Skip to main content
The BMJ logoLink to The BMJ
editorial
. 2004 Jan 10;328(7431):61–62. doi: 10.1136/bmj.328.7431.61

Preserving today's scientific record for tomorrow

LOCKSS marries age old concepts of librarianship with modern technology

Victoria Reich 1,2,3, David Rosenthal 1,2,3
PMCID: PMC314037  PMID: 14715578

Let us save what remains: not by vaults and locks which fence them from the public eye and use in consigning them to the waste of time, but by such a multiplication of copies, as shall place them beyond the reach of accident.

Thomas Jefferson1

Information stored on paper can survive for millennia; information stored digitally today may not be recoverable this time next week. With seven million pages of new information added to the world wide web each day, the volatility of websites has emerged as an urgent problem, especially as websites are becoming the version of record for scientific journals. Three studies of links in peer reviewed journals all found their useful life to be a few years. 2-4 For Stuart Brand, president of the Long Now Foundation, “This is not a good way to run a civilization.”5 For librarians whose mission is to transmit today's intellectual, cultural, and historical output to the future, it's fast becoming a nightmare. A project initiated by Stanford University Libraries is coming to their aid.

Called LOCKSS (for “Lots of Copies Keeps Stuff Safe”), it aims to provide librarians with a cheap and easy way to collect, preserve, and provide access to their own, local copy of web published material (http://lockss.stanford.edu). The project has developed software that converts a personal computer into a digital preservation appliance. If a publisher gives permission, the appliance collects content by slowly crawling the publisher's site in the manner of a search engine. Access to the collected content is transparent; the appliance acts like a web cache to deliver requested pages from the publisher, or stored pages if the publisher fails to respond. In this way a library's readers see the subscribed pages at their original location, even though the publisher may no longer provide them there.

These appliances do not stand alone but are linked via the internet. They continually audit each other's content, comparing their versions by voting on its digest (a unique value computed from the content). If an appliance finds its copy outvoted and thus probably damaged, it can repair the damage from the appliances that outvoted it.6 LOCKSS uses this process of mutual audit and repair as the alternative of careful backups and manual auditing of the backup copies is very expensive. Librarians' defence against irreplaceable loss has always rested on redundancy (one library burns but only one of many copies of a work is destroyed). LOCKSS provides for Jefferson's “multiplication of copies,” but with an electronic twist.

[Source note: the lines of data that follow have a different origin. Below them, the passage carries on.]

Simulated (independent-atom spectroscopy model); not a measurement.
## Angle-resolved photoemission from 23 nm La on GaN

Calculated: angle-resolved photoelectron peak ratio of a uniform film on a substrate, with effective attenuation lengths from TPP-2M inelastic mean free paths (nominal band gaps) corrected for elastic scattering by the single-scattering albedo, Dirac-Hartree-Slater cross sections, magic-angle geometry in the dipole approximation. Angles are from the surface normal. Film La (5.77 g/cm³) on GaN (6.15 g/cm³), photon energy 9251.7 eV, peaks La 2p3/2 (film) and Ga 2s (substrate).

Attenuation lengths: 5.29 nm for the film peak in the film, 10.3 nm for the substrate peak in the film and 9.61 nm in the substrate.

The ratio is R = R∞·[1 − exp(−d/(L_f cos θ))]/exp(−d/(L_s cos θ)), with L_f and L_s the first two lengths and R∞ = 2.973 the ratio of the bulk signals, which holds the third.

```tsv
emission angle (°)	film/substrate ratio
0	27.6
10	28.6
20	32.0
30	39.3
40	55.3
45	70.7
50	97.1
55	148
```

Initially using content provided by the BMJ and adding other titles at an increasing rate, beta testing of the LOCKSS system is under way at 80 libraries worldwide and should go into production in spring 2004. Some 50 publishers of academic journals are supporting the project.

As flaws in digital preservation systems may not come to light until it is too late to save their content, diversity is essential. Fortunately, LOCKSS is not the only game in town. The Internet Archive makes heroic, if inevitably only partly successful, efforts to archive the entire web (www.archive.org/). The Dutch National Library is cooperating with the publisher Elsevier to preserve its journals.7 Debate continues over the economic and technical advantages of distributed versus centralised approaches to archiving, as national and institutional libraries plan for the digital future.

The LOCKSS team hopes to extend these techniques to other forms of content, for example less formal journals in the arts and humanities, and government documents. With such tools libraries can continue to serve as society's memory.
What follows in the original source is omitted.